Electronic – Creating a temperature-dependent solar cell in LTSpice (using varistors)

ltspicesimulationsolar celltemperaturevaristor

I'm currently working on my master thesis and therefore need to simulate a solar cell in LTSpice.

I've already modeled and simulated some examples with constant values. But for a more accurate model, I want to make the whole system temperature dependent since the solar cell will heat up from 15°C to roughly 70°C. The problem I'm facing is implementing the temperature dependency.

As far as I know, there is no way of using a temperature curve (just temp sweeps) for the simulation. The only way to get around this problem is using a voltage dependent current source (Iph) and varistors for the series and shunt resistor (Rs and Rsh). But when I'm using varistors instead of resistors, I get totally different results which are nothing like I'd expect them to be. I attached two plots showing the difference.

Expected solar cell results
Figure 1: Expected solar cell results

Solar cell results with varistors
Figure 2: Solar cell results with varistors

Do you have any ideas what I'm doing wrong with the varistors, or is there a better way to implement the temperature dependency?

The schematics are attached. If you have any questions, feel free to ask.
Thank you for the time and knowledge you are investing! I really appreciate it.

Schematics
Figure 3: Schematics

Best Answer

Here is an attempt at a dynamic solution (everything below is some mock-up, tinkered values):

test

V1 is the reference voltage. E1 serves as a feedback error amplifier that ultimately acts as a source for the load, too. At its negative input, is what would be the variation of the temperature as a function of the load current: Vx is the current sensor, F1 takes this, attenuates it by some value (here 100x), and then feeds it to a simple lowpass RC (can add a ladder afterwards for finer control), whose values make up the thermal constant you're interested in.

Note that I used Rpar=20 and ic=25. These two values represent the temperature at "rest" (I(F1)*Rpar) and the initial temperature (ic). This is what comes up:

result

If you look at the separate, red V(temp), it starts at a value and decreases, that's because the effect of the imposed initial condition is higher than the "rest" voltage, and, since the load sees little current drawn, the temperature slowly decreases to the equilibrum. The black voltage, V(Vin), starts a bit lower due to the initial warm conditions, but then rises towards the value given by reference-rest.

Then the current ramps up, temperature goes up, and here's the not-so-nice part: the plateau should exponentially rise as a 1-exp(-x), more than it's in the simulation, but not ad infinitum, thats why an RC ladder would have been nicer since you can add series RC, too.

Then the current drops, the temperature slowly decreases, to reach equilibrum. All this time, the voltage drops or rises according to the temperature variation.

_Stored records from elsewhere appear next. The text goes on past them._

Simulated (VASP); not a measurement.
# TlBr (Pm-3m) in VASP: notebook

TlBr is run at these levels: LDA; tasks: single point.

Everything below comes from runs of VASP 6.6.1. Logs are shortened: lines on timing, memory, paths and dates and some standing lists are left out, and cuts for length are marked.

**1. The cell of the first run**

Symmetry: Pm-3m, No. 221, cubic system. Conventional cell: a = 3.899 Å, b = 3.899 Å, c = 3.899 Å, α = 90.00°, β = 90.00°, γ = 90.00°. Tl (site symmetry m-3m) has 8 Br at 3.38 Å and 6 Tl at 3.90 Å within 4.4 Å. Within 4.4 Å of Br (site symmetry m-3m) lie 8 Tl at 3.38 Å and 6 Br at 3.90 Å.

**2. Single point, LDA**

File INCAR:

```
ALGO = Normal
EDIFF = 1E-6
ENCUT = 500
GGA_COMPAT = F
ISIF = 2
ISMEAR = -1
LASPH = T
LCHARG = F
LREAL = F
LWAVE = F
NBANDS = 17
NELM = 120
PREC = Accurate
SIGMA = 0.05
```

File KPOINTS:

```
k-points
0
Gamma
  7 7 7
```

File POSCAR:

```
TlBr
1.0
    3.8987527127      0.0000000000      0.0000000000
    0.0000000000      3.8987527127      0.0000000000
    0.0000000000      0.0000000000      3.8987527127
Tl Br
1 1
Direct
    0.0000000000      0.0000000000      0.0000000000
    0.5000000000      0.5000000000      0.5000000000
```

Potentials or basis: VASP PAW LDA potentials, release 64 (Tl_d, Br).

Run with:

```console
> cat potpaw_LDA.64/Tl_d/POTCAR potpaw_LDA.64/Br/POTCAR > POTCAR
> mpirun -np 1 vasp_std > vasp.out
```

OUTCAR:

Now, I realize this is probably less than a bare-bones show, but it's a start to show how to use the temperature in a feedback loop, seeing as you already have a VCCS in there, which can be put to good use. If you use primitives such as V+F for current sensor, and VCCS or VCVS plus RC elements, your simulation will fly, so the inclusion of such a circuit will barely hinder the rest of the schematic.